Page One

Temple Going Up but Questions Remain

By PAUL KILDUFF Special to the Planet
Tuesday July 29, 2003

Construction on a 32,000-square-foot synagogue has begun on Oxford Street behind Codornices Park, but not without some still unanswered questions about the project’s financing. The size and location of Congregation Beth El’s future home has pitted a very vocal neighborhood group against the congregation since the building was first proposed on the historical site two years ago. 

Chief among the concerns of some neighbors is whether the congregation will be able to raise the estimated $8.5 million needed to complete construction when they haven’t sold their original temple at Spruce and Arch. The asking price for the building is $4.5 million.  

Plans for the three-acre parcel that formerly housed the Chinese Christian Alliance’s modest church call for a synagogue, chapel, administration offices and a nursery school. When finished the building will be comparable in size to the nearby Safeway at Shattuck and Rose. Right now work crews are busy drilling holes on the land for the building’s geo-thermal system.  

Beth El president Harry Pollack, who is also a city planning commissioner, denied the congregation is having any trouble either selling their original temple or raising funds to build the new one, but declined to discuss any details. “You don’t talk about potential buyers while you’re in negotiations or while you’re busy marketing it,” said Pollack. “I’m not going to talk about the marketing for the newspaper.” 

Pollack also refused to comment on whether Congregation Beth El member dues had been increased substantially to help pay for the new temple. 

According to a recent report in the Northern California Jewish Bulletin, the cost of the new temple has risen to $11 million. In March 2002 the congregation’s newsletter, The Builder, indicated that contributions for the project were not at the level expected. According to the newsletter, the drive to raise $3.2 million from congregants was $1.3 million short, and only about half of the full dues paying members had pledged the asked-for $5,000. The November 2002 issue of the newsletter states that the board is addressing the issue of membership retention and reported it had fallen from 630 to 447.  

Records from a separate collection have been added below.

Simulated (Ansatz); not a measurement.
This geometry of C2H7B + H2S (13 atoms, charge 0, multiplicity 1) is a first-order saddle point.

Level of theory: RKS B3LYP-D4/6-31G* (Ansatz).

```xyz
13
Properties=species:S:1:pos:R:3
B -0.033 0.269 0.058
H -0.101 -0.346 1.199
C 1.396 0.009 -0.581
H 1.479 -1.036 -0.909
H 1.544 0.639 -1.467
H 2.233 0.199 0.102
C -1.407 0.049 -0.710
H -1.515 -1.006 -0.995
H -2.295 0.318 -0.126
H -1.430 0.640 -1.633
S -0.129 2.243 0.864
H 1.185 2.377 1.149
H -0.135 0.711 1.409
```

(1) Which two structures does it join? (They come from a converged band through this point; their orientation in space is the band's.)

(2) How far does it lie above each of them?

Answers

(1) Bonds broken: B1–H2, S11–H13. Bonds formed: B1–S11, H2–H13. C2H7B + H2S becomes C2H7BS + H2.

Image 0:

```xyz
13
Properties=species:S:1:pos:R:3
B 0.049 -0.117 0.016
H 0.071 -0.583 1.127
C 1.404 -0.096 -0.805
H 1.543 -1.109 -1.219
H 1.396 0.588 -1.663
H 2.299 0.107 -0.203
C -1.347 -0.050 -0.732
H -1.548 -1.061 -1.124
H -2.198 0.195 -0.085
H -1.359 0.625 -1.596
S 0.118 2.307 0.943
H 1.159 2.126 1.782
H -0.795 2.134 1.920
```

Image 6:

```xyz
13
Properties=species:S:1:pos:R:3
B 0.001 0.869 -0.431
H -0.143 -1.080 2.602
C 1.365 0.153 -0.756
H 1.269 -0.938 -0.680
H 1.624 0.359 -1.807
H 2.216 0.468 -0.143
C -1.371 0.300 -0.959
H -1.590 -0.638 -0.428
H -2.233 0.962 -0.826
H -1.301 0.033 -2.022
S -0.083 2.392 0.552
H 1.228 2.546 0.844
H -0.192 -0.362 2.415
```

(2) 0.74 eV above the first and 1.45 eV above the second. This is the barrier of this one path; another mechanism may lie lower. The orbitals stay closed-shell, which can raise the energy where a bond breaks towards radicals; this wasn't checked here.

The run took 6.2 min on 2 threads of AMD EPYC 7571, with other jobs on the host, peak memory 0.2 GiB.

While questions persist about the financing of the new temple, David Dempster, a member of the Live Oak Codornices Creek Neighborhood Association (LOCCNA) said Beth El is living up to its end of the settlement agreement, which the organization signed with the temple a year and a half ago, allowing the project to go through.  

A key to this agreement is that Congregation Beth El agreed to daylight the remaining portion of Codornices Creek—one of the most open creeks in the east bay—on the site if money can be found to pay for it (estimate of the cost is $500,000 ). Original plans for the temple called for its parking lot to be built on the north end of the site, covering up the creek that runs next to Berryman path, a public walkway. LOCCNA protested the plan, and the parking lot and driveway were moved south of the stream. Terms of the agreement state that Congregation Beth El cannot develop the northern portion of the property.  

Currently, about 300 feet of the creek on the property that had always been open (about a third of the creek on site) is being restored. Restoration includes the planting of native plants such as willows and dogwoods and the addition of a series of step pools. It is hoped that the step pools will make it easier for steelhead trout, a form of salmon, to climb up stream to a potential spawning habitat with cooler water and more vegetation just east of the site. The fish have been spotted recently downstream to the west toward the Bay. Before many creeks leading from the Berkeley hills to the Bay were culverted (put underground in cement passageways) in the late 1940s, steelhead trout were commonly seen swimming upstream in them.  

Juliet Lamont, an environmental consultant who lives one block east of the construction site, was initially upset when crews cleared 20 mature trees on the once heavily wooded site during the initial groundbreaking a year and a half ago. But she concedes that Beth El had a right to take them out, as Berkeley does not have a tree protection ordinance.  

Another issue LOCCNA is concerned about, Dempster said, is overflow parking onto Oxford Street, when there is an event that attracts 150 or more people at the temple. Congregation Beth El has yet to submit a parking plan for such events. Any such plan would have to include a combination of valet and satellite parking—access to a parking lot nearby with a shuttle to and from the lot. Prior to opening the building a parking plan must be submitted.  

Despite the signing of the agreement, there is still lingering resentment from some neighbors over the use of the space for such a large building. “I feel that from the very beginning the city dropped the ball in not buying that as a park. It was an ideal place and had lots of beautiful greenery and now it’s gone,” said Ruth Jennings, 87, who’s lived just north of the site since 1965. “I think what they’re trying to do on this property is much too big for the property. The traffic is going to be enormous and all the activities at night are going to completely change the neighborhood.” 

Still, despite the fact that her next-door neighbor moved out because of the new building, Jennings is staying put. 

“I’m not going to be run out of my home,” she said.